Thursday, September 16, 2010

I Run to Live...

I feel the need to explain why I have such a passion for running.  This post isn't just a post about running, this is for anything you feel passionate about.  I am explaining this for my husband's sake, even though he probably will not read this. 

I am putting myself back on the list. You know, the "to do" list.  I put myself on the list because if I don't take care of myself, I can't take care of anyone else, at least not well.  I am giving myself a one hour block of stolen time where it is just me, stripped down to only my thoughts and my stinky shoes.  A block of time where I can think clearly, become one with my soul, talk to God, work through my frustrations, listen to only my music, get that "runner's high" I crave daily, ignore everyone and everything else in the world except the rhythmic beat of my shoes on the pavement.  I sometimes think of what is happening at home while I am running, hoping Phil isn't "torturing the kids" as Jacob sometimes claims.  Is Katelyn crying? Are the kids fighting? I feel guilty enough leaving for my one hour appointment with my running shoes, and then Phil says, "Why do you need to run? It's all about you." Yes, it is all about me for one hour a day.  Yes, I could let the guilt win, and not run, but that wouldn't do anyone any good.  I am a better person when I run, a better mom, a better wife, and I look better in my clothes.  I want my children to be proud of their mom, and see that it is important to invest in your health and well-being.  I want them to know that just because I am a mom doesn't mean I need to be a "frumpy-dumpy" mom who doesn't care what she looks like.  I want my husband to be proud to call me his wife.  

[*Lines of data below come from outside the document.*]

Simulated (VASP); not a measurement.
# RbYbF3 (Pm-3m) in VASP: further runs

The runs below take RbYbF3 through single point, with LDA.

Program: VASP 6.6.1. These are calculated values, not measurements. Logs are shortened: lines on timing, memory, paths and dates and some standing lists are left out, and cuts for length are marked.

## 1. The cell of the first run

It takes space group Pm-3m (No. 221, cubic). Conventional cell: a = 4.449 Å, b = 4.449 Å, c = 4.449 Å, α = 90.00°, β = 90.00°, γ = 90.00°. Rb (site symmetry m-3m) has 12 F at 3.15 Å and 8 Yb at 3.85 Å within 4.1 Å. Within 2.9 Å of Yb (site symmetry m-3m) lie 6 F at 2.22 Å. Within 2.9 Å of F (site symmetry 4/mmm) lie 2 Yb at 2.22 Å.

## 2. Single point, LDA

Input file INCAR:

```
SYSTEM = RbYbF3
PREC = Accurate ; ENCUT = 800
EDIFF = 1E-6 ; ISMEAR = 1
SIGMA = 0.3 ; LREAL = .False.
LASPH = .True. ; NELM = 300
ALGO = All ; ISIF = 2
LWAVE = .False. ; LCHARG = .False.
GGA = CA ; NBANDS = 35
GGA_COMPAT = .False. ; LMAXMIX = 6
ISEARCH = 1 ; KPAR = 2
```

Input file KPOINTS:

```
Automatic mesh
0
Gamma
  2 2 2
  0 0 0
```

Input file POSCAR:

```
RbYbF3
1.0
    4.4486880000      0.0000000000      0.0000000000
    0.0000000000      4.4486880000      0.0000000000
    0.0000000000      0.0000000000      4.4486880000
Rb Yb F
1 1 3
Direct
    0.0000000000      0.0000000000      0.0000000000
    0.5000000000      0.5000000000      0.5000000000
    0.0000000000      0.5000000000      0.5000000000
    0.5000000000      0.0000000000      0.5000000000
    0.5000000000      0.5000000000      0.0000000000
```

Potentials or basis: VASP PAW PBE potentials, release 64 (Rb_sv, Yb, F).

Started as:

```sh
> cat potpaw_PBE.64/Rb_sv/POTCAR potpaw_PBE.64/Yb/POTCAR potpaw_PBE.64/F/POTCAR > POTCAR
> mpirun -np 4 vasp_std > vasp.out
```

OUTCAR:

So, all of you significant others out there, if your spouse has a passion about something, don't give them the guilt trip about having to take care of the kids while you're gone, let them embrace their passion! Chances are they feel guilty enough about walking out that door without you adding some extra baggage, and chances are when they get back from their run, golf outing, guitar lesson, etc. they will be a better husband, wife, boyfriend, girlfriend, mom, dad, etc...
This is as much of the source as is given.